21 & Over is a tired comedy that never reaches the epic status that it promises.

Jeff Chang (Justin Chon) has just turned 21. Despite the pressure of going out and drinking legally, Jeff has decided to stay inside and sleep before his all too important exam in the morning. That is, until his old friends Miller (Miles Teller) and Casey (Skylar Astin) show up at his door and talk him into going out, despite the demands on Jeff Chang’s tyrant father. After getting Jeff Chang obliterated with alcohol, Casey and Miller attempt to him home without his dad ever knowing. Except, it’s never that easy in teen comedies, is it?

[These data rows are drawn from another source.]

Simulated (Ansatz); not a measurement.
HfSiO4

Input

21 & Over AKA The Hangover: The Early Years, Old School: The Earlier Years, or Project X: Before Youtube is pretty clear about what it is with every trailer released: A night of debauchery goes wrong and college students find themselves in the middle of bullfights, hispanic sorority riots and competitive partying. Clearly, this was always meant to appeal to the audiences of the aforementioned movies: The Hangover, Project X, Old School and even American Pie, where Miller’s character is obviously taken from. 21 & Over attempts to create it’s own disaster epic within the lives of these three men but, much like every other comedy within these guidelines, is too afraid to create serious consequences for their trio. I’d love to see a movie blending the two genres of comedy and horror where we watch a group of alcoholics drinking themselves into a stupor, getting into hilarious events and dying off one by one. Because let’s be real, if a jock got rammed that hard by a charging bull, he’s dead. Plain and simple.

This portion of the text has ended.